Eight Video Installations at Valade Family Gallery at the College for Creative Studies
The staging of the current exhibition at the Valade Family Gallery creates an enigmatic equation. Eight separate, strategically arranged, large-screen video installations by eight renowned video artists occupy the darkened gallery. Like the theory of “intersectionality” itself, which holds that all issues of gender, race, and class are interconnected, each video performs a drama of identity construction issues that might face the LGBTQ community; and each has extraordinary dramatic value with captivating characters and stories. Thanks to Exhibitions Manager and co-curator Jonathan Rejewski, the Valade space is perfectly articulated to allow for quiet, meditative viewing, but at the same time demonstrates, like a Venn diagram, the overlapping issues from piece to piece, from artist to artist, of sexual, racial discrimination, homophobia, and class elitism. The layout is a compelling stage for one of the most compelling issues of our time. By the same token, “Desire as Politics” performs a galvanizing a vision of the crippling emotional effect of our dire human landscape.

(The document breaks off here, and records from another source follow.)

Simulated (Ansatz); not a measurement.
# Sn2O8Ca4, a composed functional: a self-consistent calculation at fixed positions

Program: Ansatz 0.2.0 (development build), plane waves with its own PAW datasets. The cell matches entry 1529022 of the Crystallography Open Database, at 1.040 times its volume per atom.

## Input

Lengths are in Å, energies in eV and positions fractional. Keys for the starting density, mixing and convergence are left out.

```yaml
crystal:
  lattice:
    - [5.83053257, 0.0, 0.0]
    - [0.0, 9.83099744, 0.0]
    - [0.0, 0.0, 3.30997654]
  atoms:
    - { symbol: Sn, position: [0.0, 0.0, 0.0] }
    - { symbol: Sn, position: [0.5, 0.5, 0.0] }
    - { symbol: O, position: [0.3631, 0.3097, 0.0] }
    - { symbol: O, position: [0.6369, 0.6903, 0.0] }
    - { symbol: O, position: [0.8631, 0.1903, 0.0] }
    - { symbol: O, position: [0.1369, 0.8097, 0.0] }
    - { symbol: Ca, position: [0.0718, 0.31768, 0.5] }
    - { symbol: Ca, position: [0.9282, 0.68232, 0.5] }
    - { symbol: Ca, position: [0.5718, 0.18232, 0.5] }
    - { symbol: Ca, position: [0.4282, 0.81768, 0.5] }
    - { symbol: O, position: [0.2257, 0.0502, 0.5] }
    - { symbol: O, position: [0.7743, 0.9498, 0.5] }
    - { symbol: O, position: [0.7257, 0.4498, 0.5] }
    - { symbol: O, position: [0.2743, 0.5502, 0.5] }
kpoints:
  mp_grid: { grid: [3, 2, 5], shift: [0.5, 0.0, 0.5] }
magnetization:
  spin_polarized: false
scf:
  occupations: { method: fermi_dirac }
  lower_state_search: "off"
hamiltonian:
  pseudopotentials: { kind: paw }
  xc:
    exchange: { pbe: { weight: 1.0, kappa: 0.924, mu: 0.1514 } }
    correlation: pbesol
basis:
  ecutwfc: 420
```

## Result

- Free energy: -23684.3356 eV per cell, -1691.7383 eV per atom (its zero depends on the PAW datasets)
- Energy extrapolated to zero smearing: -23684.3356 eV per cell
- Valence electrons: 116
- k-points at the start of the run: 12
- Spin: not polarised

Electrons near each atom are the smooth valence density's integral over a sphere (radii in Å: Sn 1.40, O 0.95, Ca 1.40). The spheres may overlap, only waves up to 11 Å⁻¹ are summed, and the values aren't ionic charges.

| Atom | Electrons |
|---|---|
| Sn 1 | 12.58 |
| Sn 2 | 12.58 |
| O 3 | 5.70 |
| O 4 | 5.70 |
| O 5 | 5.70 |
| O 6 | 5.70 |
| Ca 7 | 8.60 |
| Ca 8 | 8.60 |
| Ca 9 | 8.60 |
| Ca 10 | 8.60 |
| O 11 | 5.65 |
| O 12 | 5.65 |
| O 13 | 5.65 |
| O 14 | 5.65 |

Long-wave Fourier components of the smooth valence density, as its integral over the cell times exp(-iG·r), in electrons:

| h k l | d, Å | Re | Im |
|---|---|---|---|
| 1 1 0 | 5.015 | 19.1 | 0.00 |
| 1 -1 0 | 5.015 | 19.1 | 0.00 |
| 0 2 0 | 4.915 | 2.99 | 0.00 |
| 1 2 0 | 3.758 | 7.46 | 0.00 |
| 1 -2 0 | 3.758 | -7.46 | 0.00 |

The eight artists were selected by College for Creative Studies assistant professor Scott Northrup of the Entertainment Arts faculty. As an artist and experimental filmmaker himself, whose own work is concerned with identity construction, Northrup’s selection covers a period in which the language and politics of sexual identity have undergone radical changes. From the catch-all term “queer,” to “gay or lesbian,” to LGBTQ, from basically 1985 to present, the shift from a binary language (queer or straight) to a nuanced dialectic has broken down the binary into open forms, and has become part of mainstream culture.
The earliest video, Cecilia Dougherty’s 1985 “Gay Tape: Butch and Femme,” is a strikingly complex and even, in retrospect, humorous documentary, for its diverse representation of lesbian identity. Shot in Ollie’s Bar, “a lesbian dive on Telegraph Avenue in Oakland (CA),“ it features five women’s impromptu statements about their sexual identities. At one point Dougherty herself bemoans the need to “validate our homosexuality” while heterosexuals don’t have that pressure. What is borne out in the work is the complex semiotics of the old terms of “femme” and “butch.” At one point a black woman who self-identifies as butch does a veritable standup comic routine on the semiotics of butch and femme clothing, behavior, and mores. It is brilliantly detailed and really funny how much, like a semiotician, she has paid attention to the difference between herself and “femmes.”
Like any social critique, each of the videos is complex and supports multiple readings. Filmmaker Matt Lambert’s “His Sweat,” 2016, is a four-minute, erotic exploration of sweating male nudes, and while homoerotic in style, could be seen as simply an exploration of the sculptural beauty of the male form. It’s in that difference that “Desire as Politics” is a polemic as much as a collective documentary on sexual identity.
Even more complicated is Ira Sachs’ “Lady” (1994), an engaging, 28-minute narrative portrait of a female “actress” who rambles from one identity to another, from lesbian portraying a gay man, to playing a gay man portraying straight women. We really are never sure of the psychic make up of the speaking subject. Emotionally “Lady” is suffused with a strange, unresolved longing for something, for a satisfaction that is stalemated by indescribable forces. The piece prefigures Sachs’ later film, Leave the Lights On (2012), that develops this frustration into a critically acclaimed feature, where uncertainty of sexual identity between two male characters is the prevalent dynamic.
While seemingly humorous, “Women’s Size Eight” (2017), a four-minute video by College for Creative Studies’ student Zachary Marsack, portrays the torturous effort to “shoe-horn” a battered “male foot” into a dainty, spike-heeled shoe. The physical torture notwithstanding, the metaphor of fitting a masculine-assigned figure into a feminine form is perfectly and simply stated. Marsack’s video is the only one projected on a TV, which appropriately sits on the floor where feet belong.
“Desire as Politics” executes an amazingly astute, while very human, analysis of our hybridized sexual landscape and, by so doing, suggests the deep critical readings of the so-called heterosexual landscape as well. Because of the dazzling collection of images and voices, the most eye-opening video is Rashaad Newsome’s “Stop Playing in My Face,” 2016. The title was taken from a performance by transgendered Samantha James Revlon and, through a video collage of baroque jewelry and architectural elements, Newsome designed a head-shaped sculpture and video that speaks of the patriarchy of straight life and the desire and need to break it down. In this he has employed the voices of various feminists, such as bell hooks and trans activist Janet Mock, to speak their critiques from collaged mouths in the sculpture. The selection and arrangement of videos in and of itself creates a stunning deconstruction of our gendered landscape.
“Desire as Politics” at College for Creative Studies’ Valade Family Gallery – through March 10, 2018.